Reflecting on writing my first journal article
- Dalene Duvenage
- Jul 18, 2018
- 4 min read
This assignment was a challenge and eye-opener for me in many ways. I would first like to address those things I realized I could not do, did wrong or had to improve, after which I end with those reconfirming issues that should give me a bit of self-confidence on my journey to become a practicing academic – or least to give me something positive to cling to while I’m doing my thesis proposal…

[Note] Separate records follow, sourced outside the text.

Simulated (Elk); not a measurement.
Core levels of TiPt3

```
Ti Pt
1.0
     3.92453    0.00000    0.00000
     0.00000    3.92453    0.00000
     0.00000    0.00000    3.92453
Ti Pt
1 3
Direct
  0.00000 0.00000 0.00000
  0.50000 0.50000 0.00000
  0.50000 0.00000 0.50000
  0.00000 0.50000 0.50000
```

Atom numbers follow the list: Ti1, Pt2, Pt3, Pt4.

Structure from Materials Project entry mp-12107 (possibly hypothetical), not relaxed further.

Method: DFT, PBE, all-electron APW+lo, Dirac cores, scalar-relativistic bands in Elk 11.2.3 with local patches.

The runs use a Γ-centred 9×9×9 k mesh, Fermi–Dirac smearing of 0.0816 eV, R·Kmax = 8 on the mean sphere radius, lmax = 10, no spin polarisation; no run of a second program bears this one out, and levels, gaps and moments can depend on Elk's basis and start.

My first struggle was to select a journal for my article – at first I thought “Why not go for gold and pretend that I’m writing for the Journal of Intelligence and Counterintelligence – the most prestigious peer-reviewed journal in my field?” I soon realized that it is folly to take such a simple approach: first, I’m not pretending – this is serious stuff and my chance to actually try and get published. Secondly, my data results were actually good and I have something to share with the world. Thirdly, I have spent months on my ART project, and will spend months on my journal article, it must be worthwhile all my blood and tears… So I had to change track and actually look for a journal that might be interested in what I had to say – applying primary research results in a wider context than the ivory towers of this intelligence and security world has previously done. I spent about three weeks researching all the security, intelligence, training and development, organizational development, sociology and education peer-reviewed journals, looking for a suitable home for my first foray into academic publishing. This investigation also forced me to reconsider the angle/s of my article. The data is such that I could really focus on three or four different aspects of my research and present my data in such a way that it would apply to any of the above disciplines. In the end, I had to ask myself: “What do you want to be known for? An intelligence or security specialist? An educationalist or sociologist in the intelligence/security environment? Or a security intelligence specialist that is passionate about improving the profession?” Of course, in the end I decided that my professional identity is the latter and that my chosen journal shares this identity.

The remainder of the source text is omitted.